UK retail sales jumped in October to 1.9% [expectation 0.5%, previous month 0.1%], bolstered by colder weather and Halloween sales at supermarkets. Sterling received a boost. The increase suggests that, despite all the political uncertainty, confidence is robust. The retail sales litmus test will happen next year, when Black Friday and the Christmas season are over.
Sterling lost ground early in the week as The Times reported on a leaked memo which suggested that the government has no overall plan for Brexit. It warned that Whitehall is working on 500 Brexit-related projects and could need 30,000 extra staff. More importantly, it seems that there are divisions within the cabinet over the direction of Brexit negotiations. Given the tone of Prime Minister’s Questions in the House of Commons yesterday, the division seems clear.

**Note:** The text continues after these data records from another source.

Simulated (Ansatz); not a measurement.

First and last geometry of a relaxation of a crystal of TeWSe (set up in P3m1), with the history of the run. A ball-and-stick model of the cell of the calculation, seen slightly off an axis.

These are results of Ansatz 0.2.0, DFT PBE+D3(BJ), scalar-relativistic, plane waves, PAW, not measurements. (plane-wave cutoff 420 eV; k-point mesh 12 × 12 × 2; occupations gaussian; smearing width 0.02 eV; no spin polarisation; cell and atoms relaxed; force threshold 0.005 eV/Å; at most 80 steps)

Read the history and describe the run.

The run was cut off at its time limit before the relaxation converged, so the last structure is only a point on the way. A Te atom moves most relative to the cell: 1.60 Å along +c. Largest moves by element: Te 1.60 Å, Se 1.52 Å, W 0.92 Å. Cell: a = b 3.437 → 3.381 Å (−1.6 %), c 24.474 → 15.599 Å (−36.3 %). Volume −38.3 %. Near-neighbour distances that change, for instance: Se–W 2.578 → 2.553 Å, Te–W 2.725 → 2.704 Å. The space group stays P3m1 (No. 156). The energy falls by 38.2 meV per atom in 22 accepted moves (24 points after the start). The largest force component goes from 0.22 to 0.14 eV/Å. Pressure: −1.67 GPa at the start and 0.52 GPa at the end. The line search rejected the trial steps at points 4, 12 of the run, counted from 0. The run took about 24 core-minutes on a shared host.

This week also saw the release of unemployment and inflation data, as well as a hearing with Bank of England (BoE) Governor Mark Carney. Inflation was lower than the previous reading and below forecast. Governor Mark Carney reiterated that he will definitely quit his role as Governor of the BoE in 2019 after promising to stay for an additional year last month. “I added the year out of a sense of responsibility,” Carney told lawmakers in London. He went on to say that the BoE expects inflation to hold above 2% by mid-2017.
The unemployment data painted a mixed picture. The claimant count increased by 9,800, the biggest rise since May, but unemployment fell by 37,000 to 1.6 million (4.8%) in the three months to September, hitting an 11-year low.
Looking the final trading session of the week, BoE Deputy Governor Ben Broadbent is due to speak at the Annual Conference of the Society of Business Economists.
EUR: Busy data day for Eurozone
This week saw the euro weaken slightly against both the dollar and sterling towards the end of the week. In a week with a few specific high-impact data releases, European Central Bank (ECB) President Mario Draghi opened and closed the week with speeches on Monday and Friday.
Tuesday saw German preliminary growth data coming out slightly worse than expected. French final Consumer Price Index (CPI) data and Italian preliminary growth figures were also released. Wednesday saw the recently rare event of a day without significant data releases. Today finishes on a busy note, with Eurozone price data the bloc’s current account data due. We also have the aforementioned speech by ECB President Draghi, as well as a speech by the German Federal Banks’s Jens Weidmann.
Movement continues to be driven by political machinations and with elections throughout Europe in the coming year there is a lot for the euro to be concerned about.
USD: Dollar slips from highs as interest rate talk intensifies
The US dollar slipped against a basket of currencies yesterday, pulling back from a 13-and-a-half year peak as traders digested prepared remarks from Federal Reserve Chair Janet Yellen and awaited additional comment in her testimony before lawmakers.
The market was speculating whether Yellen would raise caution about the dollar’s spike and a surge in U.S. bond yields. Trump’s victory unleashed inflation rise expectations on the back of the expected tax cuts and federal spending he promised during his campaign. Yellen maintained current rhetoric when she did speak to say that there could be an interest rate rise ‘relatively soon’ which leaves very much open the possibility of a December rate rise.
The dollar started the day strong on the back of better-than-expected housing data from the US and the fall in jobless claims to a 43-year low last week. Today sees a number of Yellen’s colleagues in the Federal Open Market Committee (FOMC) speaking, with Bullard, Dudley and George testifying. It will be interesting to see if they offer any more rhetoric around interest rate rise expectations.